Internationally bestselling author Paulo Coelho said:
"My turning point was my pilgrimage to Santiago de Compostela. It was then that I, who had dedicated most of my life to penetrate the 'secrets' of the universe, realized that there are no secrets. Life is and will always be a mystery. Life is a constant miracle, and this miracle manifests itself in encounters with other people. After the pilgrimage, I simplified my spiritual search a lot, and instead of searching for answers, I started to understand that life itself is an answer."
Santiago de Compostela has been a famous pilgrimage place since the middle ages and it continues today. They say it is where the remains of the apostle, Saint James are buried. Santiago means James in Spanish and Compostela means "field of stars". Famous people like Saint Francis and Pope John (before he was pope) walked the long way from France, through the Pyrenees to this sacred place. I was surprised to learn that the Catholic Church considers only three cities Holy; Jerusalem, Rome and Santiago de Compostela.
Today, many do the pilgrimage by bike tour (funny to see them piled in special vans with trailers), a few by horse, some by foot, but most do it by bus or car. Some do part of the journey, some do all of it and there are quite a few routes, including some from Portugal, but coming from France is the most common.
The scallop shell symbol is seen every where in Santiago and they were used as proof of ones pilgrimage long ago as they are typically found on the shores of Galicia and there is a legend about a resurrected St. James as Moor-slayer on horse, covered in sea shells (clearly used as a symbol to incite the masses during the reconquest).
I love the metaphors related to this shell. All the grooves in the shell come to one point, so this symbolizes the many routes a pilgrim can take, but all leading to a the tomb of St.James in Santiago. It also represents the pilgrims and their inner journey; just as the waves bring the shells to the shores of Galicia, God's hand guides the pilgrims path to Santiago de Compostela.
Give me my scallop-shell of quiet,
My staff of faith to walk upon,
My scrip of joy, immortal diet,
My bottle of salvation,
My gown of glory, hope's true gage,
And thus I'll take my pilgrimage.
(Sir Walter Raleigh, 1604)
We too, feel like pilgrims in our own way, as a family can not take a journey like this without great dedication and trust or without learning more about one's soul. We do not need to walk or bike to Santiago or around the world, to connect to the essence of such a journey. We had hoped to make it to Santiago during the beginning of our trip in 2006, but soon realized that it was too ambitious of a plan and we had to go to plan B. Thus, it felt a little like we have been on a very long journey here and have finally arrived!
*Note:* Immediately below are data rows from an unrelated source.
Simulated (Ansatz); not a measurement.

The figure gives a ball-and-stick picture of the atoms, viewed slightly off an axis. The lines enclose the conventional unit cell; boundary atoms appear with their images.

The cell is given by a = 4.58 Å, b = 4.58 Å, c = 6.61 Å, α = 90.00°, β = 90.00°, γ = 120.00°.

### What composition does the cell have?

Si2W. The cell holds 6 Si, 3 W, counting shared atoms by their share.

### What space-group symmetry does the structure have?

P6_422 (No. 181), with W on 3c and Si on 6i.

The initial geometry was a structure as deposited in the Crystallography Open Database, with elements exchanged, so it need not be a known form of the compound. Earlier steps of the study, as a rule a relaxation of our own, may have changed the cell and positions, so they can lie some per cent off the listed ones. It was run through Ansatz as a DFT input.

"A pilgrimage to Santiago de Compostela is the finest journey in Spain"
James Michener, Iberia
The energy is very special in Santiago de Compostela, perhaps because so many have been so happy and grateful when they arrived. Perhaps it is from Saint James' bones or all the prayers that have been said here. Perhaps it is one of those light vortex points on the planet, or because it is a University town or something else. Maybe we were influenced because we were there around midsummer, the weather was idyllic and light of day so long. I don't know what it was, but the energy sure felt very sweet to me.
We felt a wonderful mix of blissful joy, gratitude and sacredness. Discovering the lone bag-piper during the day, reading a kid's book about Santiago together near the cathedral, lazily basking at an outdoor cafe on a gorgeous day that seemed to go on forever with the sun setting after ten at night, or Tunas singers later in their colorful costumes added a soundtrack and visual delights to our memory banks. We could not resist buying some music to take home with us and used it in the car while doing deeper explorations of Celtic Spain. Here is the video that we made to capture some of the essence we felt:
One does not tend to think of pilgrimages to Santiago de Compostela as "family travel", especially with a young child, but it was an extraordinary way to experience it together, that I can highly recommend. Seeing things through a child's eyes opened my heart in ways that I would have missed if we did it alone. We will always cherish our family pilgrimage to Santiago and Galicia.
I have entered this post into a contest and group writing project at Problogger. Darren is a great guy with lots of savvy advice. This is something totally new to me, so we will see how it goes. It is about "killer titles" for blogs, but our travelogue format & travel adds some limits. Hopefully I will learn something and meet some other interesting people.